Several months ago, when every Monday seemed to bring news of a new economic catastrophe, we started throwing around the idea of “recession speed.” It’s the accelerated pace at which things—usually bad—happen during the downturn. Sometimes it seems like we’re living out some economic offshoot of the theory of relativity.
One week there is “no liquidity crisis” at Bear Stearns; the next, the bank collapses. In the morning you accept a new job; in the afternoon, the company folds. One day your investments are doing great; the next the world learns that Bernie Madoff is a crook. In two weeks last October, the Dow dropped 17 percent, wiping out big chunks of retirement accounts. As Mark Cuban recently blogged, this is the year of WTF.

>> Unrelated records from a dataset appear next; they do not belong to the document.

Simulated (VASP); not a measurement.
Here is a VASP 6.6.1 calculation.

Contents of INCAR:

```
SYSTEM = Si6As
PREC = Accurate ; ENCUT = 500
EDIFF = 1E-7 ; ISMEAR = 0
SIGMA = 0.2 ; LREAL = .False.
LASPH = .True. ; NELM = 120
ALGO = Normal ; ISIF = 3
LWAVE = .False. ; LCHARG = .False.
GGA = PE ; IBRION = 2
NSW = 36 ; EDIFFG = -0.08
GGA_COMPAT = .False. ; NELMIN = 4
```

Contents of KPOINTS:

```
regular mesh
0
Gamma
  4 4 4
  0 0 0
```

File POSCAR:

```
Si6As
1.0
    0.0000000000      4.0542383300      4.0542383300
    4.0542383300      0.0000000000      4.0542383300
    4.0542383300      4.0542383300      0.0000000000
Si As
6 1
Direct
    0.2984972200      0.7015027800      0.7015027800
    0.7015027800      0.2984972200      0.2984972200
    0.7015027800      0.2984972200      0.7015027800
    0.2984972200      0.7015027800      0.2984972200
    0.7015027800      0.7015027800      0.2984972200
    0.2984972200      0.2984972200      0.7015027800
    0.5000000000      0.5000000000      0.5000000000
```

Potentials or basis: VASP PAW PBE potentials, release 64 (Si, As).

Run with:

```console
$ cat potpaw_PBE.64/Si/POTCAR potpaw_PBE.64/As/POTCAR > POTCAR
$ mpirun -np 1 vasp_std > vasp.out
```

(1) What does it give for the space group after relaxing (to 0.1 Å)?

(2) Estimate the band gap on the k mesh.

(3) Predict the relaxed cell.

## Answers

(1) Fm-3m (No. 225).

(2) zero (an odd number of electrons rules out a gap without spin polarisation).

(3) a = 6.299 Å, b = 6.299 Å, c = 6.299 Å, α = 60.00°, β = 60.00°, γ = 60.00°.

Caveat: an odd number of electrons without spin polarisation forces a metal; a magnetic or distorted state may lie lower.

But recession speed isn’t necessarily a bad thing. Yesterday Daniel Gross wrote on Newsweek.com about how similar the U.S. recession and response is to Japan’s bust in the 1990s—real estate crash, economic stimulus package, etc. The difference is, ours is taking place in dog years. According to the deputy governor of the Bank of Japan, Gross says, “in less than two and a half years, the U.S. has experienced as much trauma and recovery as Japan did in about 12 years.” In part that’s because the government has been speedy. But it’s also because things move around the globe faster today than in the 90s. So instead of taking 15 years to slog out of it, we could be out by 2010. Take that, Albert Einstein!